Tuesday, August 21, 2012
Essenz - Mundus Numen (2012)
I have to admit that, surprisingly, my favorite track on this record was the instrumental "Observing Spectres - Schizophrenia", a disjointed noise track with clean guitars and titillating ambiance bisected with huge swells of distorted bass, rickety guitar effects and all manner of confusing chaos. This is the conceptual 'sequel' to slow, Sabbath groove of "Observed by Spectres - Paranoia" which provided a pretty great example of the band's overall duplicity. It opens with concrete grooves and then transforms into this double bass segment with driving, simplistic chords that churn repeatedly to create an atmosphere. Unfortunately, as with several other places on the album, once the band explores the blacker side of the coin, the riffs end up quite dull and uninspired, with rhythmic patterns and note selections that seem rather effortless. This is especially noticeable on a track like "Sea of Light - Plemora", where the fast riffing is used to set up a decent, punk/black rhythm. Granted, the tones on this album are so huge that the music still manages to beat in your eardrums.

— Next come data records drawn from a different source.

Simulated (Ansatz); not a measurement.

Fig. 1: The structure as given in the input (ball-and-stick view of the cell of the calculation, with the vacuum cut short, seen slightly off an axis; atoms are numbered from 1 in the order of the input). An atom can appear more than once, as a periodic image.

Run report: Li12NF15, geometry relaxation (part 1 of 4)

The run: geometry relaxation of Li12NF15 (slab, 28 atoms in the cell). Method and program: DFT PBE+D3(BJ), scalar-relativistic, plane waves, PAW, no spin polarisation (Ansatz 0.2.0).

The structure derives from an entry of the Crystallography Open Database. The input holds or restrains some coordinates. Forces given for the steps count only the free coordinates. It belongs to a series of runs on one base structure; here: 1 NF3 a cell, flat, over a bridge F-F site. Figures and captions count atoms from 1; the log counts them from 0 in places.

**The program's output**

The drums and bass are lockstep consistent and pulverizing, but with so few interesting guitar progressions to support, it all feels rather underwhelming outside of the production. The rasped and guttural vocals are also pretty average, and though the band weave in brief samples and other effects to create a more surreal, multi- dimensional feeling of atmosphere through the album, it never quite comes together for me. Also, with songs here that are often 10 or more minutes, I didn't feel that there was quite enough variation and riffing to keep my attention fixed for their entirety. Essenz does the slower, dense and droning death/doom well enough (as in "To the Bone - Mania"), and naturally their cohabitation of extreme styles creates an inherent level of dynamic tension throughout Mundus Numen. The album's loud and concussive mix will likely prove the envy of many other artists pursuing such vaunted levels of heaviness. However, while the band's lyrical themes and artwork provide a compelling sense of creativity (I also love their logo), I never felt satisfied in listening to this. The better riffs are too often offset by their less interesting counterparts, and though it's not a bad album for those seeking blackened doom done differently, I was left wanting in the end.